With air-conditioner-related thefts up, Sheriff Fleming seeks increased regulation at scrap yards.
Air-conditioning units have become a hot commodity among Flagler County thieves.
According to statistics gathered by the Flagler County Sheriff’s Office, 30 units were stolen in the first seven months of 2011. That matches the total stolen in all of 2010 and confirms a trend of increasing metal thefts. By comparison, five units were stolen in 2009.
Air-conditioning parts, copper and other scrap metals are also being stolen in greater frequency. The Sheriff’s Office logged a total of 62 air-conditioner and metal thefts in the first seven months of 2011, for a total lost value of $132,364. That already surpasses the total from 2010 (59 thefts for $115,167 in value) and is more than five times the lost value in 2009 ($24,185).

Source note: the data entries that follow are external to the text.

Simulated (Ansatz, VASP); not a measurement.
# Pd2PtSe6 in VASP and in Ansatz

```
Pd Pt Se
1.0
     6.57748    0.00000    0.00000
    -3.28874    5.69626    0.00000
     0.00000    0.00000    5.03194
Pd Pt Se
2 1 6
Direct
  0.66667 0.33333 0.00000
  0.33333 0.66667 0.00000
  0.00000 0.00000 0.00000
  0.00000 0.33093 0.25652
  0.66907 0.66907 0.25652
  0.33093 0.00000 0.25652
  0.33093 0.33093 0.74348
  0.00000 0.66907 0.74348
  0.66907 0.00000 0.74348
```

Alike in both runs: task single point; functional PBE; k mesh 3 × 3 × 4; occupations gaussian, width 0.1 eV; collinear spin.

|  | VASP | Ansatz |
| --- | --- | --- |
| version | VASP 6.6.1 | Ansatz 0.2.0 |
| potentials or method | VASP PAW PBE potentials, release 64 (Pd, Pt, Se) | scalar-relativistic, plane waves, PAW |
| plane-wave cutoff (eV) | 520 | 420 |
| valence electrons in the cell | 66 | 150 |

According to Sheriff Donald Fleming, one way residents can fight the thefts is to keep their garage doors closed. He said some reports have shown that suspects have entered residents’ garages and climbed into their attics.
“They hide until the people leave; then, they rob the house,” he said.
Other incidents show that parts of or whole air-conditioning units are being stolen, as well as unsecured metals in residential yards.
Natalie Allman is the manager at John’s Auto Parts & Metals, at 3626 S. U.S. 1, Bunnell. The shop has been open since 1974.
She said all the copper, aluminum and other parts of an air-conditioning unit are worth less than $100 in scrap metal.
Prices are determined by the commodities market. Copper has dipped 75 cents in the past week, she said, but overall, business is good. Thanks to increased demand from China, John’s Auto Parts & Metals has continued to grow, even during the recession. The company recently opened a Palatka location.
The state has regulated scrap metals since 2008. The statute states that metal dealers must keep records of everyone who sells scrap metals to them. The records must include name, address and phone number of the seller; vehicle information; physical description, including height, weight, hair color and eye color; and “right thumbprint, free of smudges and smears.”
In addition, scrap-metal dealers must provide a photograph, video or other digital image of the metals being sold, as well as an image of the seller.
Detectives from the Flagler County Sheriff’s Office are looking for every scrap of evidence they can find to solve cases of stolen metals. Allman said detectives ask her a couple of times per week for information about thefts.
To facilitate that process, Fleming said he is planning to ask the Flagler County Board of County Commissioners to take the state regulation one step further and require the scrap-metal dealers in the county to electronically provide data from each sale. That way, according to the sheriff’s public information officer, Debra Johnson, the detectives won’t have to make requests for information each time — the data will already be available to them.
But Allman said that extra information might not always be useful.
“We’ve asked the detectives before, ‘Is this doing you any good?’” she said, adding that once an air conditioner is taken apart, it can’t be tracked very easily. ”Every little piece of the air conditioner doesn’t have a serial number.”
The state regulations already cost John’s Auto Parts & Metals $30,000 in computer and photography equipment upgrades at the Bunnell location alone, according to Allman. In addition, the costs associated with the Scrap Dragon software are $200 per month.
Still, the incident reports continue to come to Fleming’s office, and he is seeking a solution.
Harold Doutt, 79, of Bunnell, told deputies that he visited the residence of his son, who was traveling. One week, he said the house was undisturbed. The next week, on Sept. 24, he returned to find that the entire outside air-conditioning unit had been removed. Nothing else was missing or damaged. Rain in the area made any attempts at gathering evidence implausible, according to the report. There were no known witnesses.
Two homes on Pineapple Drive were stripped of copper wiring or circuit breakers in late September.
In one home, detectives observed a hole in the ceiling of the master bedroom, indicating that the thief had been in the attic. The victims were given pamphlets on victims’ rights.
Other than, all the victims can do, until more evidence can be collected, is wait.